Removing Barriers to Progress for People with Disabilities

Posted on January 30, 2018 at 10:08 AM

Fergus Finlay
Fergus Finlay

Ahead of the annual Congress Disability Seminar, Fergus Finlay - chair of the Comprehensive Employment Strategy Implementation Group - looks at how we can make decent work a reality for people with disabilities

Just over two years ago the Government announced a comprehensive employment strategy for people with disabilities. It was very far-reaching and extensive and was designed to be implemented over a period of years. Ever since then, I have been chairing an implementation group, which consists of representatives of government departments, the disability sector, and the world of work – especially the Irish Congress of Trade unions.

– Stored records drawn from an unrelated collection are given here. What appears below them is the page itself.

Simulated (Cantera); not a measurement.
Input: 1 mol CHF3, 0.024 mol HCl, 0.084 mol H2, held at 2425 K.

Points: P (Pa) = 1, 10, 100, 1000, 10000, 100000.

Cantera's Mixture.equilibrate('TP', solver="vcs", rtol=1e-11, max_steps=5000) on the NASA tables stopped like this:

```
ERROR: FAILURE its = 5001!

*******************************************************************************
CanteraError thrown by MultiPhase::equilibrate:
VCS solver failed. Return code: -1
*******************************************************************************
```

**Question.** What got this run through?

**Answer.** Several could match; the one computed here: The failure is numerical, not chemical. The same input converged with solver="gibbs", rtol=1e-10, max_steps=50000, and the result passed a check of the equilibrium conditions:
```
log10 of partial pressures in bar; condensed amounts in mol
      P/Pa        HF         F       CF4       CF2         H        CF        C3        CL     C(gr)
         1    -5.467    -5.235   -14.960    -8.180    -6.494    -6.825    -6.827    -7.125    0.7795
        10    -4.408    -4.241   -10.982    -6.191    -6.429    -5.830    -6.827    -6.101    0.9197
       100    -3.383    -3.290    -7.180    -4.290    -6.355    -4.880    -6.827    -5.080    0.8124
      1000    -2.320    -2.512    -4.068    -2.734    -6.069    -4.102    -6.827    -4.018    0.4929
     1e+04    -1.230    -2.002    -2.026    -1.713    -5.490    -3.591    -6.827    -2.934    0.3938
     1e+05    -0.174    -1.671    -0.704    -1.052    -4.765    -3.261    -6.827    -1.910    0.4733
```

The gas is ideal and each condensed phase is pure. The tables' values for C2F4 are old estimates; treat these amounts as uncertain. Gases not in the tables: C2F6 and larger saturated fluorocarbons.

We all know that people with disabilities face far more challenges than most in getting a job, building a career, finding fulfilling and rewarding work to do. The figures are stark. According to the latest census, there were 176,445 people with a disability in the labour force, giving a labour force participation rate of 30.2% compared with 61.4% for the population overall. The unemployment rate amongst persons with a disability was 26.3%, more than double the 12.9% rate for the population as a whole.

As we know, Ireland is moving toward full employment. I’ve told the group I work with that against a background of rising employment and a growing economy, the figures I’ve quoted above demonstrate ongoing inequality and discrimination. We will fail to address that discrimination if we continue to fail to get education right, to set services right, to get the infrastructure around employment right, and to get attitudes right. If people with disabilities continue to fail to benefit from a recovering and growing economy, and from a demand among employers for loyal, committed and productive workers, it will be our failure, not theirs.

But there’s a lot of really good work going on. The government has agreed to double the target of people with a disability in the public service from 3% to 6% over time, and steps are being taken to make recruitment processes easier and more disability friendly. The Department of Social Protection is introducing significant changes, through its Make Work Pay report, to make it easier for a person with a disability to take up a job without threatening the access to services that he or she needs.

A new model for the allocation of additional teaching supports for pupils with special educational needs was introduced for all schools, in September 2017. The model is based on the profiled special educational need of each school and is aimed at providing better outcomes for children with special educational needs and addressing potential unfairness in the previous model.

In relation to further education and training a significant development has been the decision to establish a new social inclusion unit in SOLAS in order to support the participation of all, including people with disabilities, in accessing opportunities.

All over the country, people with disabilities report that one of the main barriers to employment is accessible and available transport. In this year’s Budget there was a multi-annual allocation of around €28m to improve accessibility. This funding is a trebling of the previous allocation for accessibility under the Capital Plan. This will facilitate the continued roll-out of the programmes to install accessible bus stops, the upgrading of train stations to make them accessible to wheelchair users and the grant scheme to support the introduction of more wheelchair accessible vehicles into the taxi fleet.

So in a whole variety of ways, a lot is happening. And yet not enough is changing. Why?

Part of the answer may be in a survey of attitudes conducted by the National Disability Authority this year. When asked about their level of comfort working with people with disabilities, respondents reported highest comfort levels for working with people with physical disabilities (8.9 out of 10), and the lowest comfort levels for working with people with mental health difficulties (8.2 out of 10). But only 18% of respondents believed that people with disabilities receive equal opportunities in terms of employment. 

The NDA also operates a help line for employers, to enable them to access support and advice around the issue of employing people with disabilities. The help line gets a lot of calls – but the vast majority of them come from employers who have encountered disability among their existing workforce. There is no sense whatever that employers in general want to take a lead – or indeed take any risk at all – when it comes to helping people with disabilities break down the barriers.

That’s why, in the report I will be publishing on the second year of our work, I will be suggesting to the Minister for Disabilities that he would consider calling an informal “summit” of employer and trade union bodies to start putting the kind of awareness campaign that is necessary in place, and to call out champions from the world of work to end the ongoing discrimination in this area.

I would really welcome the support of the wider trade union movement for an initiative like this. If we don’t work to actively break down barriers, we are implicitly condoning discrimination. People with disabilities have just as much right as any other citizen to participate in the world of work. The things that stop them – including prejudice and wrong perceptions – are barriers that we all helped to erect. They are the kind of barriers that the trade union movement exists to tear down.